It’s currently very unfashionable to mix superheroes with campy fun, and as much as I would have loved to see Hugh Jackman spouting wolf-related puns, or an Iron Man suit made entirely of lycra, the change is probably for the best. And nowhere is this point proved better than in the first ever big-screen outing of the Caped Crusader.
And I mean nowhere. This film makes Batman and Robin look like The Dark Knight; it makes The Dark Knight look like Citizen Kane; and makes Citizen Kane look like The Expendables 2. The titular role is taken on by Adam West, who looks good as Bruce Wayne, but in Batman’s unforgiving spandex suit he looks like a Fathers 4 Justice campaigner going through a mid-life crisis.
The villains, who are three-dimensional characters with complex back-stories and motivations in some of the more recent adaptations, are here loud, gurning caricatures who have one or two defining characteristics which they constantly make puns about. The Penguin (played by Rocky‘s Burgess Meredith) contributes to the villains’ schemes by providing bird- and fish-related objects, as well as magic umbrellas; the Joker (Cesar Romero) works with practical jokes; and Catwoman uses a live cat as a weapon and is afraid of water. I’m surprised none of their characteristics is being pig-like, given the amount of ham they all demonstrate.
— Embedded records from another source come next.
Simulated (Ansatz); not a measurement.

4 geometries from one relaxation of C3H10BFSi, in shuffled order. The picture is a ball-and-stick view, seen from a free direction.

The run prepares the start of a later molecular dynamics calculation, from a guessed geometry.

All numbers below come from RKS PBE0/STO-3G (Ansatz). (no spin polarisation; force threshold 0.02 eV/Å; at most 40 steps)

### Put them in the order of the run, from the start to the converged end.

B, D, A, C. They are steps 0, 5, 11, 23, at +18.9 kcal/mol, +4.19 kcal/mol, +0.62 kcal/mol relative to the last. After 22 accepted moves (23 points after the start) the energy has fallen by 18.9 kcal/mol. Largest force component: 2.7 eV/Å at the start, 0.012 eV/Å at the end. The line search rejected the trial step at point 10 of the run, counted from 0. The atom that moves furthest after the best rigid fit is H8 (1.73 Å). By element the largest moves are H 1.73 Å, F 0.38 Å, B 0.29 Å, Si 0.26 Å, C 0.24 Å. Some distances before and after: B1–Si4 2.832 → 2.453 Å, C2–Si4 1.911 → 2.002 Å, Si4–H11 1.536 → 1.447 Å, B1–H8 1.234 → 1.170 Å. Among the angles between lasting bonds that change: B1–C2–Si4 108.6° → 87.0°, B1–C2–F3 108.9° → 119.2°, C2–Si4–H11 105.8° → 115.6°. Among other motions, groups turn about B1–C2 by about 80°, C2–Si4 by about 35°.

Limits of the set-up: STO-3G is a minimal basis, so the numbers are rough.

I get that this isn’t supposed to be a serious film, and it does have a few moments which are funny in the way they’re supposed to be, but this doesn’t excuse how horrifically executed it is. The acting is atrocious, the effects are below sub-par, the make-up is laughable, the plot is indecipherable and the writing utterly baffling. Characters can’t recognise each other if they’re wearing an eye-mask, until it suits the plot. Batman has a tool for everything, until it suits the plot. The lurches in logic are so bizarre it has an almost abstract quality to it, or would do if it wasn’t a sin to use the word ‘quality’ in any way relating to this film.
This is worth watching only for die-hard Batman completists, and people who like seeing fifth rate actors’ genitals barely stuffed into shoddy lycra costumes. Unfortunately I fall into both of those categories.